WHEN I first came to Australia and clapped eyes on an ibis, skidding over in a puddle and tumbling into a bin, I knew I had found my totem animal.
While awkward, ungainly and a little brown around the tail on land, in flight the ibis is a majestic bird; and so it is that I find myself signing up at the Sydney Trapeze School, which offers a two-hour lesson for the wet-behind-the-ears, for just $60.
Our class today numbers nine girls and one guy. I look down the row and appraise my ranking. I’m here with Stacey and Laura, who are looking too sure of themselves for my liking, but my friend Kate, I’m pleased to note, has turned up in tight jeans and a dead-eyed hangover that looks to be bordering on The Fear. One down, eight to go.
The fresh meat are shown the ropes by a trio of swarthy acrobats with muscle shirts and smirks. They aloofly corral and saddle us up with the safety gear, stopping just short of a branding iron.
I get up the 8m-high wobbly ladder as fast as possible, like Basil Fawlty having a fit. Once atop the platform, you’re efficiently manhandled into position by one porn star-looking dude, while another barks orders from below. It would be an incredibly hot scenario if you weren’t looking so incredibly foolish.

Heave ho.
“Stop sticking your arse out,” I’m told for the millionth time by the man holding my entire weight with one overdeveloped bicep. I lean into space and grope onto the bar. Surely there’s been some mist-ARGH!
“Knee hang!” another acro-spunk screams disorientatingly as I whisk past him. On my first attempt, I get my limbs tangled up in a snarl of ropes so that I’m flying through the air like a human pretzel, before I’m told to call this one a day. I flip myself off the netting, back onto the ground, to polite applause.
Back in the queue of baby birds, those that have already had a go compare tremoring hands. We’re having mixed results in the air. A few have the fluid, practiced movements of gymnasts and take to it naturally; others don’t listen to direction and try and follow their instincts as to when to change position. One girl thrashes and screams in fury each time she screws up, like Maria Sharapova launching a bum serve.
On my second go, I hook my legs over the bar and flip upside down at great speed, screaming “Bollocks!” as I wend my merry way. On the upswing I see the bloke up top grinning down at me, upside down. This is fun.
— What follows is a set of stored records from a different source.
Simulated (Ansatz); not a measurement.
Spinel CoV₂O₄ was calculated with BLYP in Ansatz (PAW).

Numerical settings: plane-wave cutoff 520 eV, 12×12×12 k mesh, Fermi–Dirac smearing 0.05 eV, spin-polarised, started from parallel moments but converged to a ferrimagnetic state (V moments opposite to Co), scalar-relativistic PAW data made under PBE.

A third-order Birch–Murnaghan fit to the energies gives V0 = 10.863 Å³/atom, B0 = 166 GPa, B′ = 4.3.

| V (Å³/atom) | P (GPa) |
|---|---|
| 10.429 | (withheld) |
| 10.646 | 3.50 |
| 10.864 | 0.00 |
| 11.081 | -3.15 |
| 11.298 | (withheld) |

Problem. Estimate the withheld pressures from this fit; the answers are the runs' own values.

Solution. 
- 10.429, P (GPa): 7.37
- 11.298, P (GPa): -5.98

This move I'm pulling's too sophisticated for most catchers.
An hour and a half in, the ante is upped dramatically when instructor Jesse takes his shirt off and flips himself onto the opposing trapeze. We powder ourselves with chalk while Tom lines us up on safe ground and gets us all to grip his sizeable forearms to make sure we can remember how to use our opposable thumbs.
Everyone’s gone quiet, contemplating their impending catch, or lack of, but determination suddenly seems to run down Kate in rivulets. Even though she is an English, and only accustomed to gymnastics with a vodka in her hand, she plumbs some primal depths of coordination. We watch her ascend the ladder in awe. “She’s going to do it,” ripples down the line.
Sure enough, just as I reach the top of the ladder, Kate is launching herself forth, executing each manoeuvre perfectly before Jesse grabs her arms. They make one arc together, before he hurls her down into the net like Mr Darcy, Heathcliff and Mick Dundee combined.

Kate in full flight.
We all gasp. The bitch! I momentarily forget my fear of heights, watching from the platform, but she totally puts me off my stroke.
“Hup!” the guy holding onto me yells. I contemplate the meaning of “hup” for a second and then jump off the platform. To perform a catch, you need to hook your legs up on first sweep and have your arms stretched out over your head on the second, or the moment’s passed. I’m not as aerodynamic as I’d hoped. “NO CATCH!” comes the humiliating yell.
Back on the ground, I grab Kate, who’s glassy-eyed and actually quivering.
“Probably a good thing I fucked it up,” I whisper. “I think I would have had an [word removed to prevent future regret].”
“Didn’t you hear me scream?” she returns. And pads off aimlessly.
Keeper? Realistically, the acro-spunks would have guffawed about our flailing limbs and dampening sweatpants as soon as we were out of earshot, but nevertheless, we’re all going back for seconds.